Monday, September 6, 2010

Restful Trees (a personal post)

Today I rest. The music of the wind shivering the tiny yellow leaves on a mostly green tree fill me with peace. Normally my mind is fast moving and flitting back and forth between thought and effort. Today my mind rests.

Over the last three weeks, I've become all aspects of womanhood for a moment. It sounds like something someone would say to explain away some bit of wisdom taken from a lighthearted and maternal moment. No. Two weeks ago I had a loss. It feels like two months... funny how time slows. I have moved forward with vigor to live life to the fullest. Dancing. Laughing. Screaming. Today I cry. I know that this isn't all that interesting a post. It's much more personal and close to me. But, I had to write. I had to write somewhere where my family doesn't pry. Where my coworkers won't leer. I had to write about an emotion that has no name. I don't know if this will make logical sense, since emotion is rarely logical.

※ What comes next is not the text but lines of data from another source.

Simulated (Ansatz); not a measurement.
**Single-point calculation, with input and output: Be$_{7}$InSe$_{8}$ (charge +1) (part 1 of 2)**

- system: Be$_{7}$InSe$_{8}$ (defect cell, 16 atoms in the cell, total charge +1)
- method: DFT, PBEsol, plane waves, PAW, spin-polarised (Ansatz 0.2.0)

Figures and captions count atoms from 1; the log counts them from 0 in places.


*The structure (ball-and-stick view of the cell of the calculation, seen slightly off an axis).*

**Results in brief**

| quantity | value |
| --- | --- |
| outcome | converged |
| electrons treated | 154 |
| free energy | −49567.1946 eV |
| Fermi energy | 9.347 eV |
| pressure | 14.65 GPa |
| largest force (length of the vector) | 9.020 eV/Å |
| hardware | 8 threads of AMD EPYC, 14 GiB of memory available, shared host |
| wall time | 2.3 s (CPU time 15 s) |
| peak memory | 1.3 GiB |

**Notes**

I was the Maiden. I became the Mother. And now I am the Crone. Creation and Death dwelled within me. I mourn and rest. Soon I will live faster. Breathe harder. Smile brighter. Today, there is no rule for that. There are gentle smiles. There are soft steps. Tomorrow my words may be sharper. I will not care when someone cries. I will not hold someone who fears. All of my care and compassion are for me now. And I will drink it up until I am filled.

And I am a better woman for it. I am the dark mother... and I am healing.